Re: DOM Xpath comments from Curt Arnold on 2001-11-02 (www-dom@w3.org from October to December 2001)

From: Curt Arnold <carnold@houston.rr.com>
Date: Thu, 1 Nov 2001 20:53:32 -0600
To: <www-dom@w3.org>
Message-ID: <001701c16349$8fd38110$7600a8c0@CurtMicron>
> Actually EntityReferences doesn't exist in the XPath data model, so I
think
> it's puposly left out. However the entityreferences children are inlined
> (and merged with andjecent textnodes) so _they_ still exist in the tree.
The
> EntityReference it self doesn't exist though.

Entity References are normalized out (as are CDATASections) of the XPath
data model, but they may be represented as distinct nodes in a DOM.  If I
have a fragment like:

<Description>&boilerplate;<!CDATA[[ >>>]]>Some Text</Description>

and entity references and CDATASections are not normalized, then I don't
have a single node that corresponds to Description/text(), so DOM XPath
allows any of child nodes of Description to represent the entire XPath text
node.  However, Entity Reference's were not listed in the list of acceptible
context nodes, so if you passed descriptionElement.firstChild as the context
node, the query would execute if entity references were expanded, but fail
if they were preserved.

> This is exactly how TransforMiiX is designed (the XSLT/XPath engine used
in
> mozilla). We have one common interface similar to XPathResult and separate
> implementations for each result type.
>
> What we have had to do (Peter van der Beken has made a preliminary
> implementation of DOM XPath) is to have a wrapper that holds an internal
> object which can be of any result type. However this defeats the entire
> purpose of reuse it's only the wrapper that gets reused, the internal
object
> is dropped and recreated on every evaulation.
>
> One way to help this situation without dropping support for reuseing of
> XPathResult objects would be to allow the implementations to return a new
> XPathResult if it is not able to reuse the supplied XPathResult. OTOH this
> might create interopability problems.

I've just got to think that the true performance benefit of explicit
XPathResult recycling is either negligible or imaginary.

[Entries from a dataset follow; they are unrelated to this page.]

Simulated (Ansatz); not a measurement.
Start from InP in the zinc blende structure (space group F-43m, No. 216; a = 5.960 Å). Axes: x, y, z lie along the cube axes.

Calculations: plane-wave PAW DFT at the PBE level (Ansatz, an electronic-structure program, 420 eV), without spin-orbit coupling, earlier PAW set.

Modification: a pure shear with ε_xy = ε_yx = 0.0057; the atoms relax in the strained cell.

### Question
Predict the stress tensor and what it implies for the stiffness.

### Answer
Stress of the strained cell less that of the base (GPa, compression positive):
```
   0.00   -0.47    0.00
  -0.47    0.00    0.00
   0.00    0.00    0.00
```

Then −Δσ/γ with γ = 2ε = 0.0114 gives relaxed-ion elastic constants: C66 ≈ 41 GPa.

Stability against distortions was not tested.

If you have a preliminary implementation, we could look at starting the test
suite.  Is it accessible from ECMAScript in your experiemental build.

> I think that this sounds like a really good idea. We are just about to
make
> our XPath engine to produce sorted nodeset instead of unsorted ones, since
> much time can be saved if the nodeset is sorted during evaluation rather
> then after. This save would be totally lost if we are not told if the
> nodeset is to be sorted until after evaluation.

The ORDERED / UNORDERED were about preserving document order in a query
since fabricating a document order in a datastore that doesn't have a
structural order (like a query against a database) might be expensive or
multiple threads could be querying the tree and the first found might not be
the first in document order.

I had mentioned in an earlier post but forgotten that a sort parameter
(along the lines of xsl:sort) in an XPathExpression would be greatly
desired.  If such a sort parameter were added, then UNORDERED would skip
evaluation of the sort clause.

> While I don't like the getSetIterator or getSetSnapshot functions either,
I
> don't think putting it all in the same interface is ideal either. I
propose
> that XPathSetSnapshot and XPathSetIterator iterator inherit XPathResult:

There seemed to be a design philosophy to avoid interface coersion, hence
the putting all the result types in one monolythic XPathResult set.  If
avoiding interface casting was not a design goal, then the appropriate
approach is to put all type specific functions into distinct interfaces,
like :

interface XPathResult
{
readonly attribute short       type;
}

interface XPathResultNumber : XPathResult
{
readonly attribute double numberValue;
}

interface XPathResultString : XPathResult
{
readonly attribute DOMString stringValue;
}

interface XPathResultBoolean : XPathResult
{
readonly attribute boolean booleanValue;
}

> interface XPathSetIterator : XPathResult {
>   Node               nextNode()
>                                         raises(DOMException);
     readonly attribute boolean valid;
> };
>
> interface XPathSetSnapshot : XPathResult {
>   Node               item(in unsigned long index);
>   readonly attribute unsigned long   length;
> };

It seems like an interface coercion has to be cheap compared to an XPath
evaluation, so the desire to have one big interface may be misguided.

>
> On a separate issue, I think that XPathSetIterator need some way to detect
> if it still is valid without causing an exception to to be thrown. I
propose
> that an isStillValid() function is added to the iterator. The function
> returns a boolean indicating if the nodeset is still valid. The function
> returns false if a call to nextNode() would throw an INVALID_STATE_ERR
> exception. The function does not indicate if a subsequent call to
nextNode()
> would return a non-null value or not.

I'd agree on that, though probably a "valid"  boolean attribute on
XPathSetIterator would be better than a method.
Received on Thursday, 1 November 2001 21:53:45 UTC